Tin Angel is a local restaurant serving local ingredients in an upscale, creative, eclectic setting.
Three times a year they do blindfolded tasting: Halloween, New Year's Eve and Valentine's Day. The tasting is a 4-course dinner and only one course is blindfolded. The blindfold allows people to fully experience the flavors and textures of the food. Tin Angel doesn't do anything extreme, they just give you the opportunity to dive into your other senses for a moment.
The tasting menu for Valentine's will run on February 14, 15 & 16th. Reservations can be made on the website: thetinangel.com.
Kestrel, owner and creative director of Tin Angel, joined us on The PLACE with a blindfold taste test, and she's kind enough to share their house soup recipe.

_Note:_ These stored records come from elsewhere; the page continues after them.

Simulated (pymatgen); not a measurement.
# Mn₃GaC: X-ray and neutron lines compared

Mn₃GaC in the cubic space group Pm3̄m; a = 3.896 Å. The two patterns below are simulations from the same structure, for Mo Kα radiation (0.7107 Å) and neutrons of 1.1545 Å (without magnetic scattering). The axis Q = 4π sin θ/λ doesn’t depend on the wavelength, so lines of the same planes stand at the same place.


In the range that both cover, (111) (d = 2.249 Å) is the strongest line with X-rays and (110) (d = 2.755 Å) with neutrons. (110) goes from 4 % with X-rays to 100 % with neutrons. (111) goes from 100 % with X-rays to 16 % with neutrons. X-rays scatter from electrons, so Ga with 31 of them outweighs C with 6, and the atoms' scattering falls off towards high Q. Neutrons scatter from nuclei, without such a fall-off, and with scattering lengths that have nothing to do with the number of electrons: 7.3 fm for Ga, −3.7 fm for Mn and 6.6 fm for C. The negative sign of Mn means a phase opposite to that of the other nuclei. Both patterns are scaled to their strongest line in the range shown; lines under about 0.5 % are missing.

Tin Angel`s Spinach & Fontina Zuppa
¼ Cup butter
½ Cup flour
½ Cup chopped sweet onion
1 Cup white wine
3 Cups heavy cream
1 Cup Veggie stock
1 Cup fontina cheese - cubed
1 Cup fresh chopped spinach lightly packed
Make a roux with the butter and flour by stirring together in a skillet for about 3 min until it becomes a thick paste. Set aside
In a 2 quart sauce pan, simmer the sweet onion until it becomes clear (do not caramelize) season with S&P. Deglaze with white wine. Add veggie stock and cream. Bring to a simmer and stir in the roux. Cook on low until soup starts to thicken - about 10 min. Add Fontina cheese and keep stirring to prevent scorching. Remove from heat and let cool.
In a food processor blend spinach with juice of ½ the lemon. After soup has cooled completely add the spinach and blend again until smooth. Reheat and S&P to taste = Garnish with tomato oil and crostini.